This manuscript is overall well written and easy to follow. The topic fits GMD very well. The authors nevertheless are challenged to better bring out its novelty or significance beyond applying an existing reservoir scheme over Spain. The objective of this study was two folds. First, it “proposes” a global and parameterized reservoir model. Secondly, it performs sensitivity analysis on the model parameters.  Specific comments on the two aims are the following.

• The first aim of the study

Their statement is factual as the model simply converts deterministic values presented in Hanasaki et al. (2006) to parameters. However, even that is not the first attempt as it has been attempted by Shin et al. (2019). For example, in Equation (5), at M = 0.5, this Equation becomes Hanasaki. Similar case for Equation (6). Therefore, in general, this is an existing scheme. The naming of a scheme developed by others as new is also wrong from my point of view.

• The second aim of the study

Concerning the sensitivity, the identified most sensitive parameters are ones anyone could generalize through educated guesses. C_treshold is the parameter for the lower bound of the Hanasaki schemes, the storage capacity to mean total annual inflow ratio. Equation (6) represents the final release where ‘c’ is the determinant factor. Below the threshold, the Equation is a one-parameter function, and the threshold has no influence. Above the threshold, it is a three-parameter and uses the threshold value directly. This is also the case for the M parameter (Equation 5). Further, the sensitivity analysis is performed on the flow; both M and C_treshold play a major role in release estimation. So, one can easily reach the same conclusion without performing the sensitivity analysis.

Since the novelty on the modeling or parameterization side is somehow limited, perhaps the authors can provide more analysis and discussions on the similarity and difference between the reservoir/river dynamics in Spain and other regions, hence producing improved scientific understanding. 

General comments

The authors examined parameterizations of reservoir operations in Spain. They employed a series of formulations developed by Hanasaki et al. (2006) that reproduce reservoir release and storage. They conducted intensive parameter sensitivity tests and identified several highly sensitive parameters. They also analyzed the performance of 215 reservoirs to discuss why they performed better or worse.

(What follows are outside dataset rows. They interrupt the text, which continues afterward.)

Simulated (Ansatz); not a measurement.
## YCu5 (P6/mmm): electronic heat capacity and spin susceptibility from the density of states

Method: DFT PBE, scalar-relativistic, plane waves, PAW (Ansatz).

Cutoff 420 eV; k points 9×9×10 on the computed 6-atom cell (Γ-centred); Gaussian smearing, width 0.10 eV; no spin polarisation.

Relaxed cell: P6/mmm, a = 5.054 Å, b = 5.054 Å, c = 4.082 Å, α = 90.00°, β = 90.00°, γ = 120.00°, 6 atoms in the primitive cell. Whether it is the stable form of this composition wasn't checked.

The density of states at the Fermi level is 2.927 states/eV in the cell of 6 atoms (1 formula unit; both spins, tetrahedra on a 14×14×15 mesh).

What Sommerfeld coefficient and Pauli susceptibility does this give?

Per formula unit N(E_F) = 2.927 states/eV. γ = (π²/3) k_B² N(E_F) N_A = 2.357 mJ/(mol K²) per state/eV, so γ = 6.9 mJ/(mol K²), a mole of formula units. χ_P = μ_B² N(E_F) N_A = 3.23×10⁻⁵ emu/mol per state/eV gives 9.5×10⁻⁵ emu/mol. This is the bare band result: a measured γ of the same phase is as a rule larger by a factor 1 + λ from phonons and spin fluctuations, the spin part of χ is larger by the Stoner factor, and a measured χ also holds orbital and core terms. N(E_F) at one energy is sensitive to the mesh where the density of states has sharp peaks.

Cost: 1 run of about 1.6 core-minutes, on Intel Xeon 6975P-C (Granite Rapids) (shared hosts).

The formulation of Hanasaki et al. (2006) has been employed in many global hydrological models, but is rarely additionally and carefully validated. This study is unique because it presents the results of intensive validation in 215 reservoirs in Spain where reliable data are well accessible. Another interesting result, somewhat surprisingly, is that the simple formulation works well with observations in many cases.

The manuscript is quite well written and clear.I only noticed that a few technical clarifications are necessary in several parts as detailed below.

Specific comments

Line 82 "direct runoff Rd": What is this? Is this different from "tributary inflows"?

Line 135 "Unlike Hanasaki et al. (2006) scheme...": It is a bit unclear as to what exactly is different from Hanasaki et al. (2006). Does it mean that industrial and domestic water requirements are not considered in this study? For readers' convenience, it would be nice if the authors add a list of the major changes from Hanasaki et al. (2006).

Line 400-415 “When using Sobol indices, …”: I couldn’t follow the discussion for these two paragraphs. In short, I couldn’t understand what Figure 12 is showing. What does it mean by “shifts in C_2M”? What is the PDF being discussed here? A bit more detailed and readable explanation is needed.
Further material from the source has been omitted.